By Julie Zander, Marketing Operations at Numeric Analytics

“The IDC predicts that by 2020, marketing organizations will be radically reshaped. The core fabric of marketing execution will be ripped up and rewoven by data and marketing technology.”  Additionally, Forrester highlights that “IT is losing its control over business intelligence platforms, tools, and applications often due to ITs inability to operate at the increased pace of the business.”

As digital marketing gains an increasing percentage of the total business marketing spend, the task to keep up with the rapid and constant changes of technology can be overwhelming – for both IT and Marketing.  As the technology evolves and marketing spans across numerous devices such as smart phones, tablets, laptops, television, video, social media, SEO and email, do you have the right tools, talent and partnerships in place to keep up with the expanding engagement needs?

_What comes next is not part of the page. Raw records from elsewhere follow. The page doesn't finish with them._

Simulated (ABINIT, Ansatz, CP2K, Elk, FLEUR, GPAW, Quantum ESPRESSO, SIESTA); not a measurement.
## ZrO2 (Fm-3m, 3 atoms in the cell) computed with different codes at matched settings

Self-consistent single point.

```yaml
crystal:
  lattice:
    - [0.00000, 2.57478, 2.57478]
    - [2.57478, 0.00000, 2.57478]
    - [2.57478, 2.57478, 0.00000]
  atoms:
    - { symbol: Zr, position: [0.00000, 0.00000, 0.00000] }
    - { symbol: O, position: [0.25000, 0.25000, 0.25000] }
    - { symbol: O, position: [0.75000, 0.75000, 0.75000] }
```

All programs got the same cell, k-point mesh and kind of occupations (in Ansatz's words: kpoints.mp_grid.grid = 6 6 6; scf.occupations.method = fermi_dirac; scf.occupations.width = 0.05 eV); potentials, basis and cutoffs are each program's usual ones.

Without strong cooperation, Marketing and IT run the risk of working in silos. Marketing doesn’t get what it needs, and IT doesn’t understand Marketing’s goals well enough to help choose the right tools and the right time. Partnership to understand the business need and match the right tools is critical to success.

In some instances, organizations may end up working with existing enterprise applications that are ill-equipped to handle the increasing demands of the digital space.  In other cases, businesses try to play catch-up and run the risk of entering a “train-install-launch” mode – continually chasing after the next “big thing” which prevents them from realizing the full benefit of their current solutions.  The pace of technology creates the need for companies to be even more agile, innovative and collaborative than ever before.

When IT has a firm understanding of the real-time needs of marketing, and Marketing has an awareness of application capabilities, and both groups gain insight from their customers, organizations are bridging the gap and are able to create an alignment around platforms and technology and creating a customer-driven strategy that everyone has a stake in.

A recent IBM C-Suite Study stated that companies whose CMOs effectively partner with their CIOs outperform their competitors.  Whether you’re a large organization with C-Level leaders, or a smaller business with a simple marketing and IT department, the same rules apply.  Those organizations who have a clearly defined set of identified needs and goals, and who work as an integrated team with the full and collaborative support of Marketing and IT will be in the best position to capitalize on and realize the full potential of digital marketing.